It's quite strange that Rust classifies \0 as a control character rather than a whitespace character. This is a little counter - intuitive. In other programming languages, \0 is usually classified as a whitespace character. What's the consideration behind this?
Looks like the Java function considers any C0 control code plus the ASCII space character (0x20) to be whitespace. That is, the Java definition of whitespace for this method is different than the Unicode definition of whitespace that the Rust str implementation uses.[1]
The difference in what is considered whitespace explains the difference in behavior. Presumably the Java method won't remove non-breaking spaces and the like either, for example.[2]
You had an expectation due to your background. That's reasonable. But as it turns out, Rust has a different definition of whitespace than the Java trim function, based on the Unicode standard.[1] That definition is unlikely to change to arbitrary include \0.[2][3] (It also means that str::trim trims things that Java does not.)

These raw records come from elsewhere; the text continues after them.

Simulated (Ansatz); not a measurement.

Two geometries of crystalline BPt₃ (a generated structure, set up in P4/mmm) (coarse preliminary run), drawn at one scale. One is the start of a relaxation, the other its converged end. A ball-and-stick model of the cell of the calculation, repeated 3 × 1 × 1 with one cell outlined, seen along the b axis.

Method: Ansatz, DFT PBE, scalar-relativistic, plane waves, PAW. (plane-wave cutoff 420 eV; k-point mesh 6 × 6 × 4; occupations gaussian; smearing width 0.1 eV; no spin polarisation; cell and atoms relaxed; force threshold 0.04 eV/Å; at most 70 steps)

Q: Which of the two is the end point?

Bummer, but so it goes. If you need a method that trims \0 (or other C0 codes) ((and-or doesn't trim non-ASCII unicode whitespace)), you'll need another method than str::trim, be it provided by a crate or your own creation.
other language such as Python also have other interpretations, etc. ↩︎
It is not classified as whitespace in C, Python, C#, Swift, Go, OCaml, or Haskell. I also believe it is not considered whitespace by most regex engines.
null is not white space in BASIC either. If first byte (word in UTF-16) is a null then a null terminated string has no content, no matter what garbage exists before the null after the defined string length. (Windows uses null terminated strings a lot! Are you talking about another OS?)
In fact, null is not a space of any kind, all the way from ITA2 till now. It is a do nothing control code.
Alright, it seems that it has deviated a bit from my initial idea. Actually, I just think that the trim() function can remove characters like \t and \n and (blank) and so on, but it doesn't remove \0. That's where my confusion lies.
I'm wondering where you are getting these strings from that have null's in them?
If they are actual null terminated strings as used by C perhaps you can make use of Cstring to handle them, including turning into Rust String. CString in std::ffi - Rust
But what about those nulls you have at the beginning in your example or in the middle? That is very unusual.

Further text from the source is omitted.